I found a better alternative in, of all places, Wally-Mart. In their artsy-craftsy department they sell a line of acrylic hobby paints, under the name of either Plaid, or Apple Barrel. Flats are $.50 for 2oz., gloss $1.00, and satins $.87. The flat white (I imagine any color would do) makes an excellent filler for joint gaps, shallow depressions, and those nasty underwing mounting holes that never seem to file flush. It fills with minimal shrinkage, and when dry, smoothes with a swipe of 600 grit to an invisible feather. Hit it with a zots of primer or finish coat and you’ll never know it’s there. More about Wal-Mart paints anon.

COLORS & MARKINGS

 I guess this is anon enough. I’ve never found reason to stray from my devotion to Testors enamels, particularly since those Japanese aqueous concoctions sell for $5 plus shipping per fraction of an ounce. Because this was an expendable, experimental affair, I thought I’d see what all the acrylic fuss was about. I bought a few Wal-mart paints, dredged up some wrecked wings and fuselages, and got a fistful of glazed white 4X4 wall tiles from Lowes, which make excellent mixing pallets as well as test paint surfaces. Brushing straight from the bottle produced a fair to middlin’ coverage. Brush marks leveled out, and surface detail such as panel lines and rivets poked through adequately. For spraying, I diluted with equal volume of Future, now called Johnson’s Pledge Floor Care, and blasted it though my Badger 150 at high pressure. The gauge read 35lbs, but those things are never accurate. Normal spray pattern yielded a grainy texture. I would guess that could be cured by a few drops of retarder, such as Windsor and Newton Acrylic Flow Enhancer ($7 at Michaels), but a cheaper and more immediate solution was making slow, repeated passes at high volume needle settings. That produced a heavy, glass-like layer that dried and shrank overnight to a thin, taught coat that snuggled into and around all surface detail. After another day drying in the sun, it resisted attempts to scratch and gouge it with a fingernail or plastic shard; and one of the ceramic tiles survived a Pots-and-Pans cycle in the dishwasher without losing any paint.
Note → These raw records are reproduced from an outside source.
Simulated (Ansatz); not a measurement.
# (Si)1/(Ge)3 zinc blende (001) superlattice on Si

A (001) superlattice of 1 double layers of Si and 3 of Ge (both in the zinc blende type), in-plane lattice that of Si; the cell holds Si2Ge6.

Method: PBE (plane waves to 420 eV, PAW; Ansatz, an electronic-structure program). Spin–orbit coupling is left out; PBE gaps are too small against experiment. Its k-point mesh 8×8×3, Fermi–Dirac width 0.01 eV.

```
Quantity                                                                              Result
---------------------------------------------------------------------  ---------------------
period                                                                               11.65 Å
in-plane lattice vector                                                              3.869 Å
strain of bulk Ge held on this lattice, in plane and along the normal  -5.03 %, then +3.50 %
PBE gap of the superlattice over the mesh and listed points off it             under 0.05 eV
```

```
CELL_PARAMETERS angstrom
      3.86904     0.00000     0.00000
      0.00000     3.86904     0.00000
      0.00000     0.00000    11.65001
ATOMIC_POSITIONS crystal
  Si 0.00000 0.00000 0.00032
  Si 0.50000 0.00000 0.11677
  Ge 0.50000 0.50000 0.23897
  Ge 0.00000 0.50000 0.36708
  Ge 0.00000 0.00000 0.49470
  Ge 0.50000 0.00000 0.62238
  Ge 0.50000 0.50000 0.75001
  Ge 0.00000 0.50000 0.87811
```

Convinced I was on to something, I mixed up some gloss OD and gray, masked the greenhouse with DIY Baremetal foil (Reynolds Wrap and glue stick), and laid multiple coats on the basic airframe. Incidentally, the canopy was fixed and affixed using another Wal-Mart discovery – or maybe it was from Lowes. JB Weld Quick Clear is free of the glitches that plague other brands. It has initial tack, it starts to set quickly to a workable consistency, and it dries perfectly clear, releasing the swirls and bubbles usually trapped by mixing. Once dry, I applied the hodgepodge of decals salvaged from the spares box. Most were yellowed and brittle with age – just like the reviewer, but succumbed to the last bottle of Solvaset locatable in the PHX Valley, and settled down all soft and snuggly. My wife suggested that I try bathing in the stuff. According to internet photos, the yellow squadron number should be “25” vice “23”, but the latter was easier to cut from the Superscale numbers sheet. After a few more days of drying in the sun (I was afraid this thing might turn into a raisin) everything was sealed in multiple coats of Future. I like my models all bright and shiny.

All the bits and pieces need extensive fiddling, particularly the main landing gear covers. A scoop in front of the windshield had to be scratch built, while several of the nubbins left on the sprues could not be identified or located on photos, so they were omitted. Radio antennae of “invisible thread completed the project.

CONCLUSIONS

Another one of these expendable projects and the mo-jo may come back. If you want a 1/72 P-35, hunt up the MPM version.